HARKWELL BATES, Respondent,

v.

O. C. GAGE, Appellant

No. 2,176

Supreme Court of California

October, 1870

Appeal from the District Court of the Fifth District, San Joaquin County.

COUNSEL:

W. L. Dudley, for Appellant.

The Court had no jurisdiction over this case for the purpose of a trial on the 16th day of November, 1868.

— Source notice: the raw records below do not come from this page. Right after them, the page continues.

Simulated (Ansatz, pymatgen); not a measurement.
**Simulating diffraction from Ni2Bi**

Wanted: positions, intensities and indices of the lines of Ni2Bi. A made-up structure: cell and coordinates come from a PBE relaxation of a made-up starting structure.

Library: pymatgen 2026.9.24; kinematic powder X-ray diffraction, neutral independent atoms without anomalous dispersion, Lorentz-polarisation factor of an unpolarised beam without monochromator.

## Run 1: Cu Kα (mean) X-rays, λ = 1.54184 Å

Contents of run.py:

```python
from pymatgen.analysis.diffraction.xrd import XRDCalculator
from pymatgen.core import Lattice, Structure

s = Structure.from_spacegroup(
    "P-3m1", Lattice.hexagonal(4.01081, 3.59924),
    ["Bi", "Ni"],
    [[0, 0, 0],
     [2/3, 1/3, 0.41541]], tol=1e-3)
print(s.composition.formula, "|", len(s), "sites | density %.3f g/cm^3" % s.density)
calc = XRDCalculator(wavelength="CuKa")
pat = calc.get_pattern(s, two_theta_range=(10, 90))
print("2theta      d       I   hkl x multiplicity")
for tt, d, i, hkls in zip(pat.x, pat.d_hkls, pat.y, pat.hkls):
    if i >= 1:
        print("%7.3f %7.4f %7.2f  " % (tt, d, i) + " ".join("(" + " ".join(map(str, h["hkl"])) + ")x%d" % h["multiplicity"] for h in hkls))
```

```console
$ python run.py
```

There was no Court at the time this trial was had--no legal jury, no legal proceedings of any character whatever. The term expired for San Joaquin County, two days before the trial of this cause. It was tried on the day that the term of the Court commenced in Tuolumne County; and while it is true that the parties, as well as their attorneys, entered into a written stipulation to try the cause on the 16th of November, 1868, and actually appeared, and went through all the forms of a trial, that did not, nor could it give jurisdiction for the very good reason that jurisdiction cannot be conferred by any act or acts of parties to a tribunal, otherwise possessing none. Consent of litigants cannot create a Court. Therefore the stipulation signed by the parties and attorneys in this case, did not authorize the Judge to try the cause at the time the parties appeared beforehim. (Hicks v. Ludwig, 9 Cal. 173; Smith v. Chichester, 1 Cal. 409; Norwood v. Kenfield, 34 Cal. 329; Day v. Waggoner, 3 Texas 515; Germand v. The People, 1 Hill 343.)

J. H. Budd, G. F. Martin, F. T. Baldwin, and J. G. Jenkins, for Respondent.

The attempt has been made in former cases to avoid the effect of stipulation, but without avail. (Cahoon v. Levy, 10 Cal. 216; Glosback v. Foster, 11 Cal. 37; Bowen v. Hickman, 29 Cal. 460.

It is true that a Court cannot commence a session at any time not authorized by law, but it may continue a session regularly begun after the time for commencing a term in another county, and must continue until the business is finished, or until the time for commencing a term in another county. We think provision is made for continuing a session after the time for the commencement of a term in another county, from the fact that the Sheriff is authorized to adjourn the Court from day to day, for a week, if the Judge does not appear to preside. The purpose of this we understand to be that the Court may close any business which is pressing at the session then in progress.

JUDGES: Temple, J.,...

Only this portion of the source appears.